Despite comparable skill, past research has shown that women in MMOs are often relegated to the outskirts of battle, following instructions from male guild leaders who are, generally, fighting in the fray. Even the appearance of women in MMOs counts against them in combat: Large breasts, twig-thin waists, and skimpy armor can assert a female gamer's supporting role before she even picks up a sword. As a result, women often play male avatars to defend against potential harassment, which a startling 63 percent of female gamers report confronting.

Women are still perceived as minorities in games, despite the fact that they constitute 48 percent of gamers (40 percent for MMOs). A vocal 60 percent of Americans view gaming as a male activity—one of the many factors deterring women from identifying as "gamers."

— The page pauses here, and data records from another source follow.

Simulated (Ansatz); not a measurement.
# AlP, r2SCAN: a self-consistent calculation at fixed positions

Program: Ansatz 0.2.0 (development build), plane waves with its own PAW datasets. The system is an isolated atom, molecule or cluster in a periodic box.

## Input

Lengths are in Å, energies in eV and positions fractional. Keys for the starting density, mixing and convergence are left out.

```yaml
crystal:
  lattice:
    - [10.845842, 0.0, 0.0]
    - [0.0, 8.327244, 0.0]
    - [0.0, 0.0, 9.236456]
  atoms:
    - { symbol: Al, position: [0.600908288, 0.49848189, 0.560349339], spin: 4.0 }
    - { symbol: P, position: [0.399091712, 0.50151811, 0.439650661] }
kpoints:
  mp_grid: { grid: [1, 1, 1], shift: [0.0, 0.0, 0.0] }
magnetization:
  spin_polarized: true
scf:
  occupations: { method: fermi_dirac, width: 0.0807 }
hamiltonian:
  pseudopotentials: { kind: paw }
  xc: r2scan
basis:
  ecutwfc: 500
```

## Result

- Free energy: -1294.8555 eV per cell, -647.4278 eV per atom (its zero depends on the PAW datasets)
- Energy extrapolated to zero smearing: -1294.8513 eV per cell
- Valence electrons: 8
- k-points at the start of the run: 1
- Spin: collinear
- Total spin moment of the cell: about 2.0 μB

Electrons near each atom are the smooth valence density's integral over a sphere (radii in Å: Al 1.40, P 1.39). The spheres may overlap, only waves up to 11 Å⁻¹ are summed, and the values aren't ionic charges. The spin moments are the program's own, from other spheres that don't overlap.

MMOs may seem like a niche battlefield to play out greater trends in sexism, but recent research has argued that online video games can provoke an interest in STEM and computer-related fields, where the women are notoriously under-represented. The imagined ability difference between men and women also serves to dissuade women from taking on leadership roles in online games—an opportunity that could potentially motivate her to lead in real life.

Although gender information was self-reported by players, the researchers note that gamers' incentive to misrepresent themselves when creating accounts (and not avatars) is low. The researchers were also careful to note that their findings were limited to MMOs, and that results could be different in other game genres. Despite this, the message is clear: More than dragons and night elves, a gender gap in MMO skill is the real fantasy.